A UDRP complaint for the domain orbbitz.com was denied by a 1 member panel at the National Arbitration Forum.
Complainant, Orbitz Worldwide, LLC represented by CitizenHawk, Inc., filed a complaint for the domain orbbitz.com owned by A Kiansu from Vietnam.
Orbitz waited 11 years to file the complaint and still managed to do a terrible job. The panel seemed to punish Orbitz for doing a copy/paste of the requirements of finding bad faith registration and use but not actually providing any evidence at all.
The disputed domain was registered by Respondent in January 2002. This makes one wonder why complainants get 11 years to file for a complaint while respondent gets only 20 days to respond.
The Panel wondered why a party, especially one represented by an experienced representative didn’t make ANY arguments as to prove bad faith registration and use. To make these arguments on behalf of the complainant it would require the Panel to assume facts not in evidence. Complainant failed to meet its burden of proof of bad faith registration and use under Policy ¶4(a)(iii).
On March 1, 2013, pursuant to Complainant’s request to have the dispute decided by a single-member Panel, the National Arbitration Forum appointed Houston Putnam Lowry, Chartered Arbitrator, as Panelist.
Panel’s Discussion and Findings
A. Identical or Confusingly Similar
Complainant owns the trademark registration with the United States Patent & trademark Office (“USPTO”) for the ORBITZ mark (Reg. No. 2,799,051 filed Jan. 19, 2001; registered Dec. 23, 2003). Respondent appears to reside in Vietnam.
Registration of a mark with the USPTO establishes rights in a mark, and the rights relate back to the filing date of the registration.
Complainant claims Respondent’s <orbbitz.com> domain name is confusingly similar to Complainant’s mark because it differs by only a single character from Complainant’s mark. Respondent includes Complainant’s mark and merely adds a single additional letter, “b.” Prior panels have held “the mere addition of a single letter to complainant’s mark does not remove the respondent’s domain names from the realm of confusing similarity in relation to the complainant’s mark pursuant to Policy ¶4(a)(i).” See Google, Inc. v. DktBot.org, FA 286993 (Nat. Arb. Forum Aug. 4, 2004) and this Panel agrees. Respondent adds the generic top-level domain name (“gTLD”) “.com.” Adding a gTLD (which is required for a domain name) also does not adequately distinguish Respondent’s domain name from Complainant’s mark under Policy ¶4(a)(i).

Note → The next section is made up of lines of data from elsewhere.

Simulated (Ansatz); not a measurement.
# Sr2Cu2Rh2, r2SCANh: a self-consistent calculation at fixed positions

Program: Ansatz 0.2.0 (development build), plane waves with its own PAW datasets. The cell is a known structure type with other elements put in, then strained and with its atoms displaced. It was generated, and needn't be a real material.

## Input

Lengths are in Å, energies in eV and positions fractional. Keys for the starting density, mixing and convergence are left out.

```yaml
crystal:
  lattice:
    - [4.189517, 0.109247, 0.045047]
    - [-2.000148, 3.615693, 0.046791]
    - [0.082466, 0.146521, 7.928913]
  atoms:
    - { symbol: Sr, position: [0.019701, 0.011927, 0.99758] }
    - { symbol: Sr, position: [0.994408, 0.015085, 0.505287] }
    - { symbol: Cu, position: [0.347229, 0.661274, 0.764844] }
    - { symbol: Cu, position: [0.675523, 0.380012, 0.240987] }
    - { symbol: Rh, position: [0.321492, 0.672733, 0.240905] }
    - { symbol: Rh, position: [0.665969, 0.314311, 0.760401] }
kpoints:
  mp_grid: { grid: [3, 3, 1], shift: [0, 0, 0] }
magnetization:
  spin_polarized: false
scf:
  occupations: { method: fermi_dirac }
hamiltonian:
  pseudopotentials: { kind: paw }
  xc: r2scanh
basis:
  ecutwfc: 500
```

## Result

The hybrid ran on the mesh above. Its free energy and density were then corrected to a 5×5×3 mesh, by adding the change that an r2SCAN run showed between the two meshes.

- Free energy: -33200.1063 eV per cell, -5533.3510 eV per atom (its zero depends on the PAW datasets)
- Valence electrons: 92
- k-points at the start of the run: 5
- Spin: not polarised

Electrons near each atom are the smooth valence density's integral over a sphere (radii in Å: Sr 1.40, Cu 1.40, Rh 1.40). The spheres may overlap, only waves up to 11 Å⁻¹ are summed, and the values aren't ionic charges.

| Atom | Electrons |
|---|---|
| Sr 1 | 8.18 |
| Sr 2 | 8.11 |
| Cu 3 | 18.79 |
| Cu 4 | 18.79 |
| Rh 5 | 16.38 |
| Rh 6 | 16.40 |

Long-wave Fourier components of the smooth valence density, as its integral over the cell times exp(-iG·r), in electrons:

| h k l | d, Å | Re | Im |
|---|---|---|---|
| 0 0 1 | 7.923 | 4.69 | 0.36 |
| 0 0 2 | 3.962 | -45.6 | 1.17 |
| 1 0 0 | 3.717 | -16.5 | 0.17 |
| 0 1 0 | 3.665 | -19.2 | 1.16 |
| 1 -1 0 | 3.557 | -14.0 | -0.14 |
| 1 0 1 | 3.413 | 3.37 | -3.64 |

B. Rights or Legitimate Interests
Complainant claims Respondent has not been commonly known by the disputed domain name. The WHOIS record for the disputed domain name lists “A Kiansu” as the registrant.
Complainant argues Respondent is using the disputed domain name to resolve to an empty page featuring no substantive content or links. The website located at Respondent’s <orbbitz.com> is a blank, white page. Respondent has failed to make an active use of the disputed domain name, which means Respondent is certainly not using the disputed domain name for a bona fide offering of goods or services under Policy ¶4(c)(i) or a legitimate noncommercial or fair use pursuant to Policy ¶4(c)(iii).
While Respondent has had the owned the domain name since January 31, 2002, it apparently hasn’t used it at all. If the web site isn’t used at all, Respondent could not have acquired any rights to the domain name.
C. Registered and Used in Bad Faith
Complainant claims Respondent’s disputed domain name currently resolves to an inactive site and that alone constitutes bad faith registration and use. That alone isn’t enough.
Complainant argues Respondent’s disputed domain name is a classic example of typosquatting. The Policy does not mention typosquatting as a ground for finding bad faith registration and use. Did Complainant assert Respondent registered the domain name primarily for the purpose of selling, renting, or otherwise transferring the domain name registration to the complainant for more than Respondent paid? No.
Did Complainant asset Respondent registered the domain name to prevent the owner of the trademark from reflecting the mark in a corresponding domain name and Respondent has engaged in a pattern of such conduct? No.
Did Complainant assert Respondent registered the domain name primarily for the purpose of disrupting the business of a competitor? No.
Did Complainant assert Respondent intentionally attempted to attract, for commercial gain, Internet users to its web site by creating a likelihood of confusion with the Complainant’s mark? No.
Why didn’t Complainant make these arguments? This Panel does not know. This Panel is loath to make an argument for a party, especially one represented by an experienced representative. To make these arguments would require the Panel to assume facts not in evidence.
Complainant has failed to meet its burden of proof of bad faith registration and use under Policy ¶4(a)(iii).
Respondent has not registered or used the <orbbitz.com> domain name in bad faith if Respondent has not violated any of the factors listed in Policy ¶4(b) or engaged in any other conduct that would constitute bad faith registration and use pursuant to Policy ¶4(a)(iii).
The Panel finds Policy ¶4(a)(iii) NOT satisfied.
So the complaint failed at the third element of the UDRP. For the foregoing reasons, the Complaint was denied.